KANSAS CITY, Kan. -- People who live in the Argentine neighborhood in Kansas City, Kansas, say they are thankful the Unified Government is reviewing their flooding cases.
Leaders are investigating the possibility that the damage from the floods may not have been just an act of God. Residents whose homes were destroyed by the flooding say the city needs to be held responsible for the lack of drainage in the area.
“It was either tear everything out after already replacing everything multiple times, which financially I just couldn’t do, or move,” said Tim Curry, a KCK resident.
Curry moved into his new home in KCK after his home flooded four times in the Argentine neighborhood and black mold took over his basement.

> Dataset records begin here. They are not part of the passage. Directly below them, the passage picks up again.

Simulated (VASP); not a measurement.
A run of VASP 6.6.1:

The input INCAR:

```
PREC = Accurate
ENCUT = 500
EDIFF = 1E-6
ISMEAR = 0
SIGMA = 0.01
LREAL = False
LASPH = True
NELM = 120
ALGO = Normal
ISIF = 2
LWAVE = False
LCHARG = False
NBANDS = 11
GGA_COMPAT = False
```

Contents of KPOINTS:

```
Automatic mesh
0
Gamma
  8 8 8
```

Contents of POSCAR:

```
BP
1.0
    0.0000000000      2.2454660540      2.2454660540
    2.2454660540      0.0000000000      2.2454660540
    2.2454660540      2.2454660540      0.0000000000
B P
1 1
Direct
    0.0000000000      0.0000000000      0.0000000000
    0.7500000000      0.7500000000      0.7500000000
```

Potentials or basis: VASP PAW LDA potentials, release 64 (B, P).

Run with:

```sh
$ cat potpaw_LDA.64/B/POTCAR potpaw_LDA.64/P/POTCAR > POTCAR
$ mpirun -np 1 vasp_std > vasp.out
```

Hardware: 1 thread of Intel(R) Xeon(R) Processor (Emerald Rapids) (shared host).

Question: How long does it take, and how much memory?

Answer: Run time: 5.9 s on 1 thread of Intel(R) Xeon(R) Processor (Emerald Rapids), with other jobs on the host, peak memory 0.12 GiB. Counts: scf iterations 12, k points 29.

“The fact that we were walking around in three, four feet of water, waist deep, stomach deep, flooding our vehicles, getting into our homes, four times in a month? Something wasn’t right there,” added Curry.
Ann Brandau-Murguia, the Unified Government 3rd District Commissioner, asked to be on the agenda of the local neighborhood meeting and met with residents earlier this week.
“I felt like they needed to have some sort of personal response from their elected officials,” Brandau-Murguia said.
She met with the County Administrator and the Public Works Director before that regarding the area near 24th and Strong Avenue.
“They contend that the flooding was primarily a result of a lot of rain happening at one time, in a very short period of time, they also have informed me that the Unified Government failed to open the flood gate that drains the water into the river,” Brandau-Murguia added. “I did ask them if the level of the river was at concerning levels, that they would want to keep the gates closed, and they said no, the level of the river was not at a critical height that required the gates to be closed, or remain closed.”
The county administrator, Doug Bach, said if there’s something they need to take responsibility for, they will, but said there are a lot of factors that determine their decisions.
“You can’t just have a preset — once it hits this level we open the gates, there’s a lot of factors in that,” said Bach.
Curry lived in the lower area of Argentine.
“There has to be a solution to fix what’s happening, for it to flood four times in one month, we knew there was something down there that wasn’t right,” Curry said.
“There are many factors that affected that, one — there are not enough storm sewer inlets in that area to absorb that amount of rain water that quickly,” added Brandau-Murguia, “The second problem is there is an ongoing investigation if whether or not the tree removal done at 42nd and Swartz may have clogged up the drainage system at 42nd and Swartz, and how that impacted the water in that lower area.”
“We went back into some of the other areas and talked to some of the residents and found out what happened in each situation, so there may be one or two houses in one area that may be impacted by runoff that’s coming into their area, and that may have caused flooding there, or it may have been something on their own property, and that’s what we need to go through and make that assessment,” Bach said.
Curry wants to be reimbursed for all the damage, and wants the problem fixed for those who can’t move like he did.
“You could say that there could be some fault on the Unified Government, which they will evaluate on a claim by claim basis,” Brandau-Murguia said. “That doesn’t mean they will accept responsibility for everybody that experienced damage during that flood, but at least they’re willing to investigate, meet with the residents, and see if there’s some responsibility on their part.”
The Unified Government is holding an educational event about the flooding on October 5th. It is open to the public, and will be held at the police south patrol station in the Argentine area from 5:30-7:30 pm.